Series: On Dublin Street bk 2
Author: Samantha Young
Johanna Walker is used to taking charge. But she’s about to meet someone who will make her lose control….
It has always been up to Johanna to care for her family, particularly her younger brother, Cole. With an absent father and a useless mother, she’s been making decisions based on what’s best for Cole for as long as she can remember. She even determines what men to date by how much they can provide for her brother and her, not on whatever sparks may—or may not—fly.
But with Cameron MacCabe, the attraction is undeniable. The sexy new bartender at work gives her butterflies every time she looks at him. And for once, Jo is tempted to put her needs first. Cam is just as obsessed with getting to know Jo, but her walls are too solid to let him get close enough to even try.
Then Cam moves into the flat below Jo’s, and their blistering connection becomes impossible to ignore. Especially since Cam is determined to uncover all of Jo’s secrets even if it means taking apart her defenses piece by piece.
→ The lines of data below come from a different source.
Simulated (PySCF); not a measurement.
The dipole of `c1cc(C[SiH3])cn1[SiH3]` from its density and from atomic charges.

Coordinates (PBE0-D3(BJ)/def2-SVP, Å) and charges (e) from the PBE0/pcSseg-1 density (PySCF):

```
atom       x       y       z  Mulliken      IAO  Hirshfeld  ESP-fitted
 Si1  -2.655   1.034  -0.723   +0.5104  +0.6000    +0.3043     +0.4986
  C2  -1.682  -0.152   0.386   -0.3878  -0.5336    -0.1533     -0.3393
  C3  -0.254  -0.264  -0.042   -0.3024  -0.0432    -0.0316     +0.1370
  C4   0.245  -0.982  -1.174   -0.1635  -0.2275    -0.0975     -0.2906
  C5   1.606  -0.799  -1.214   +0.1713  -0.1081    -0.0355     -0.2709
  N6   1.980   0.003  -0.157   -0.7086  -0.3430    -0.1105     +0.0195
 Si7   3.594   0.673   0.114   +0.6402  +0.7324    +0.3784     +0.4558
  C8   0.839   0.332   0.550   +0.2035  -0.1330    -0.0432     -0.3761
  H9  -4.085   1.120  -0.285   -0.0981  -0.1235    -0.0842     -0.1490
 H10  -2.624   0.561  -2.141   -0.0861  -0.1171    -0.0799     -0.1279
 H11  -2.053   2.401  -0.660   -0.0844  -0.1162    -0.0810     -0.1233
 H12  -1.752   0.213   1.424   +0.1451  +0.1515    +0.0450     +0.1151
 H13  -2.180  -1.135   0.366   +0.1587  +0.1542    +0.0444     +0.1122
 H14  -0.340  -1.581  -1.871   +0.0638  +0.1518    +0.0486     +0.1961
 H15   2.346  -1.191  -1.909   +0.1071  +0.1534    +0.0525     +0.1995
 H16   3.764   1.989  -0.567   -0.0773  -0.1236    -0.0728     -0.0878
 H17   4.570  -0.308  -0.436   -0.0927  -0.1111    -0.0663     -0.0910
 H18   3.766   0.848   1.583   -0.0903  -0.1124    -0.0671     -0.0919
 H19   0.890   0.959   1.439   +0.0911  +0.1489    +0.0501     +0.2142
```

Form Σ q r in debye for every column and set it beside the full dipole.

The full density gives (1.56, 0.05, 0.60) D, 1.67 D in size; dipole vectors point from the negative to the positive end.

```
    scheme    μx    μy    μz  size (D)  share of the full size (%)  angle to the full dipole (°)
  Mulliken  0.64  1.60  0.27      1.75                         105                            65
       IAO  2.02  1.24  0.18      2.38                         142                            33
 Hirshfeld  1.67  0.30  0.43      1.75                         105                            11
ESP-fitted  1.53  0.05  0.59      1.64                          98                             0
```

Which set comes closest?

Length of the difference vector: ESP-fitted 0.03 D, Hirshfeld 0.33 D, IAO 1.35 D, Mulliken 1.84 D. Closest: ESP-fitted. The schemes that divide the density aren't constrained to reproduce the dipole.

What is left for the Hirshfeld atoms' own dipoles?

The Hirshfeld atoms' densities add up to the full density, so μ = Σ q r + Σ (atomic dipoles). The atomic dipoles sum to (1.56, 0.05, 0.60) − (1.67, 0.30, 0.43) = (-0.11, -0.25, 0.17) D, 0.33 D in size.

Samantha Young is fast becoming one of my favorite contemporary authors. I love how real her characters are. Add in the realism of characters speaking they way they do in Scotland, and it brings them to life.
During On Dublin Street I wasn’t sure what to think of Jo, I couldn’t decide if I liked her or merely tolerated her as one of Jocelyn’s co-workers. As Down London Road began I still wasn’t sure what I thought of her, and then I was caught up in her story.
Jo is a complex character, at first but as you begin to get to know her you discover she’s doing the only thing she can to survive and to protect her her younger brother. When she first meets Cam there is a spark, one she doesn’t want as she has a boyfriend, one she thinks she could eventually fall in love with.
But the attraction can’t be ignored and when Cam becomes her neighbor and the truth about her life is revealed they both have to make some decisions.
What I love about this book is the journey of self-discovery that Jo goes on. How she has to evaluate her life and what she want’s out of it. It’s not an easy journey, as she has to deal with her own self-image, the image others have of her, her family, and Cam.
There were times I cried, and times I laughed reading Down London Road. This is one of those books I will read again and again.
If you enjoyed On Dublin Street then you won’t want to miss Down London Road.